Consumer group finds dangerous lead in candles

Posted: Thursday, February 24, 2000

WASHINGTON (AP) - Couples who light candles for a romantic dinner - or because the power goes out - could put enough lead into the air to endanger small children, said a study released Thursday by a consumer advocacy group.

Of 285 candles bought in the Washington area, 86 were stiffened with metal and nine of those used high amounts of lead, the Public Citizen study said. Most of the candles came from China or Taiwan and one came from Canada, reported Dr. Sidney M. Wolfe, director of the organization's health research group.

U.S. candle makers agreed in 1974 to stop using lead under a voluntary accord with the Consumer Product Safety Commission, which investigated lead in candles and found no specific health risk.

Last year the commission began another investigation, spokesman Russ Rader said.

``We don't know that there is any kind of health hazard associated with leaded candles,'' he said. ``Anytime we get reports of lead involving consumer products it's a concern of ours.''

Wolfe said the candles tested released lead amounts that exceeded what the commission says is dangerous for kids under six years of age - taking in more than 15 micrograms - 15 millionths of a gram - in a day.

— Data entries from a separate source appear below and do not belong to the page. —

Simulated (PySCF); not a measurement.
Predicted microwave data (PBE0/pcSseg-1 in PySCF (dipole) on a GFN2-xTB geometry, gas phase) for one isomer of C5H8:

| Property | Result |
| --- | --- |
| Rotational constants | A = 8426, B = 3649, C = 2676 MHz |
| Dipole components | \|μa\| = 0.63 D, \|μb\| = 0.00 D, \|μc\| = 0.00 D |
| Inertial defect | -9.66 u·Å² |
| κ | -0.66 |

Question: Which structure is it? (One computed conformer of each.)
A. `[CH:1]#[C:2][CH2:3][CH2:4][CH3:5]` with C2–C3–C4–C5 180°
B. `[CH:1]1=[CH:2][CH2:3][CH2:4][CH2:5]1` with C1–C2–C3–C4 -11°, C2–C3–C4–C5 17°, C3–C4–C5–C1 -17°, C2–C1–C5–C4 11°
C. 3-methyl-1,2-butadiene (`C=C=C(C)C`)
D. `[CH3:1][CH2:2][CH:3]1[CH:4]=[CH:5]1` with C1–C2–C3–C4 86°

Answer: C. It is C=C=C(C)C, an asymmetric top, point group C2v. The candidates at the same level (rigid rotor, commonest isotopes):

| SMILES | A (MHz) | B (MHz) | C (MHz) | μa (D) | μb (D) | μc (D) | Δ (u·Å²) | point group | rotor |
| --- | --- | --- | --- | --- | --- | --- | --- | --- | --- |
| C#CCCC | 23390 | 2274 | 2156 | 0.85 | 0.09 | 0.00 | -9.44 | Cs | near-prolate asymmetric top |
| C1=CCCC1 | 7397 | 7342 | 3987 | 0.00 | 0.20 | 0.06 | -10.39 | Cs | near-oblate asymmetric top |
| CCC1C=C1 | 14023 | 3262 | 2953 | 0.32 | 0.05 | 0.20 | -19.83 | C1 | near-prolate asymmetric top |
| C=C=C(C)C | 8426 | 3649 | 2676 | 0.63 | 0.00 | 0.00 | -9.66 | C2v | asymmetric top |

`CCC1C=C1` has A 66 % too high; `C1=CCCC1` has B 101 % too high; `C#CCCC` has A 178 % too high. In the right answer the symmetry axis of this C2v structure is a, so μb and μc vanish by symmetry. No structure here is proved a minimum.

``In roughly 20 minutes walking or toddling or crawling into the room with any of these candles burning, when it's at the peak concentration...would cause more than 15 micrograms to be ingested,'' he said.

The Public Citizen study concluded that when the lead-wick candles burn for three hours they can produce average air lead concentrations ranging from nine to 33 times higher than recommended by federal guidelines.

The National Candle Association, which represents American manufacturers and distributors, said the majority of wicks manufactured in the United States are made with 100 percent cotton and no metal core. Those with metal are typically made with zinc.

To test for lead, consumers can take the metal core of an unused candle and rub it on paper. A lead wick will leave a mark like a pencil; zinc and tin wicks will not.

The candle association said the United States manufactured 375 million pounds of candles in 1998 and imported 30 million pounds, most of those from China.